It's good to see that these guys are as good as they ever were, but both the best and worst things about this album are that they're very much like they used to be. The good side of that is that they were and are rather talented, a straight ahead heavy metal group with solid musicianship and notably good solos. The bad side is that what was fashionable in 1981 often seems acutely clichéd in 2019.
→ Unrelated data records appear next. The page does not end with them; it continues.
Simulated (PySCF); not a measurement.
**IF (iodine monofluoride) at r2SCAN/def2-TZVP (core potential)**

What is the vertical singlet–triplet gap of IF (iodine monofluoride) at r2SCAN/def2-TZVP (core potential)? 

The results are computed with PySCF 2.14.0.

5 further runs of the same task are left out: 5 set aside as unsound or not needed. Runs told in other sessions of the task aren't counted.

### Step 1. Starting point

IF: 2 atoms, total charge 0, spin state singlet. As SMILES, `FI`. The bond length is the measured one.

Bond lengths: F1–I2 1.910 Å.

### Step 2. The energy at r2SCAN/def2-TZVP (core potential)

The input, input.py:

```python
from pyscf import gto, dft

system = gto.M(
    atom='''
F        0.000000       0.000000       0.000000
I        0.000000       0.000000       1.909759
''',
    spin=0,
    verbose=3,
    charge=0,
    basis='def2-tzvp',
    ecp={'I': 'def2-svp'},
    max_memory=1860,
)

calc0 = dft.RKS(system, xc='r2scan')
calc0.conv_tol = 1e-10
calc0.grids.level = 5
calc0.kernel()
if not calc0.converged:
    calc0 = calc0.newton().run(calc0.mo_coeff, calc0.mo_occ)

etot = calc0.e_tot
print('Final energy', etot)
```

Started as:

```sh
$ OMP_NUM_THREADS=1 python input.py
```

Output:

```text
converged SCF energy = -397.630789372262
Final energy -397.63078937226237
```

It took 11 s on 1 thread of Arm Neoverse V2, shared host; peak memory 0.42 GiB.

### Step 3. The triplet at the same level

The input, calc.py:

This album kicks off with a great example of both in its title track. Brotherhood of Metal is a solid slab of old school heavy metal. It has a long piano-driven intro, then kicks in hard and, well, runs through a whole slew of clichés. This is very much for the "armies of denim and leather" and, while it's nowhere near as embarrassing as what Manowar get up to nowadays, it slides a few slots down the same scale. I was OK with it on first listen, thinking that its biggest flaw was that it was a little too long, but a second time through elevates the cheese factor.
And that keeps on coming. The cheese is there in abundance on Everybody's Rockin', which could have been written in 1984. It's there on Louder Than Loud, because of course it is, but it is kind of the point on that track. It's there on Tyrant King too. And Party All Night. And Tonight We Ride. And... yeah, it's there on pretty much all the songs on this album. This is a great choice to play heavy metal cliché bingo to and you can pick any song with similar results.
The good news is that, however clichéd it gets, it's played very sincerely and very well. The riffs are strong, the solos are worthy and the vocals do exactly what they need to do. The influences are worn on the band's sleeves too, with Judas Priest being the most obvious. Everybody's Rockin' could be a Priest song, merely with different vocals. Smoke on the Horizon could be too, even though it adds the heavy organ sound we expect from Jon Lord (and it adds it in gloriously). Add in the Manowar/Virgin Steele mindset of the opening track and you're pretty much set for the rest of the album.
Brotherhood of Metal runs to eleven tracks (hey, this one goes to eleven) and they're all consistent in both quality and cheesiness. The other song that I'll highlight is Party All Night, because Feinstein stops playing on the verses to give Bordonaro's bass the lead. He does a fantastic job but that's not the point I want to make.
I'd been impressed from the very outset about how easily I could hear the bass on this album. In fact it felt almost offputting that there was a bass in the mix, because producers tend not to be capable of acknowledging that the bands they work for even include a bass player. The Rods, of course, feature Carl Canedy in their line-up and he's a producer of note when not performing, so I have no doubt that he's the reason behind the laudibly audible bass.
I found metal in 1984, just a little late to be a big fan of the Rods. I'm sure that, had I been born in the US instead of the UK, I'd have picked up their older albums quicker, but I heard them and liked them. I like this as well and recommend it, but it's going to seem outrageously cheesy to anyone who weren't metalheads in the early eighties. The real question is whether you care or not.